Jordan winemaker Rob Davis inspects a barrel of the 2016 cabernet sauvignon blend. Jordan Vineyards & Winery has tweaked the style of its popular cabernet sauvignon, moving toward using French oak barrels exclusively. (Dave McIntyre)

Most people with a successful product don’t want to fiddle with the formula. Why fix what “ain’t broke,” after all?

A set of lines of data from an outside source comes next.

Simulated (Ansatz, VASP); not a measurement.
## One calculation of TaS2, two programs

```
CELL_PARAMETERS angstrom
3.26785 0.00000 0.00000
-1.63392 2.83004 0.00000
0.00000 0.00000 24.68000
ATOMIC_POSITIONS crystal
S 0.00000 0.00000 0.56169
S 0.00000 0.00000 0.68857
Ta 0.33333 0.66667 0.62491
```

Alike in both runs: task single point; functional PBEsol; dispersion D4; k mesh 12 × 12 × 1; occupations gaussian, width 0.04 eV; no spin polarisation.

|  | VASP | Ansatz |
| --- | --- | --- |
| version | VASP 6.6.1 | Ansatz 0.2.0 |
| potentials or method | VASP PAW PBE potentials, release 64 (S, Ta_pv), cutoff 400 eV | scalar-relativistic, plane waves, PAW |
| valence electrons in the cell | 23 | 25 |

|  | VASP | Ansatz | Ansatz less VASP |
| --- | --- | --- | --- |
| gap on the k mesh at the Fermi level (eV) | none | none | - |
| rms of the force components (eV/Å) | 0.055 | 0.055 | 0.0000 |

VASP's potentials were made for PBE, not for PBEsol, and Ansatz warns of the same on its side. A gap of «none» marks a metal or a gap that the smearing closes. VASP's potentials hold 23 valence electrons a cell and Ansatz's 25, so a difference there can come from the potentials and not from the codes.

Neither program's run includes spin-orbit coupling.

That didn’t stop John Jordan and Rob Davis from tweaking their popular cabernet sauvignon at Jordan Vineyard & Winery in Sonoma County’s Alexander Valley. Davis has been the winemaker at Jordan since Tom and Sally Jordan, John’s parents, founded the winery in 1972. For three decades, he made cabernet that was a sort of Franco-American mash-up of styles. Tom Jordan loved bordeaux, and wanted to produce wine in the French style. But it was a Napa Valley cabernet — the Georges de Latour Private Reserve from Beaulieu Vineyards — that convinced him quality cab could be made in California.

The Georges de Latour was aged in 100 percent American oak, so Tom Jordan decided his cabernet would split the difference: half aged in French barrels, the rest in American. And he hired BV’s celebrated winemaker André Tchelistcheff as a consultant.

The formula worked, and Jordan’s cabernet became a standard-bearer for California in general, and Sonoma’s Alexander Valley in particular. They kept to the French style, maintaining alcohol levels under 14 percent when California cabs crept up to 15 percent and higher.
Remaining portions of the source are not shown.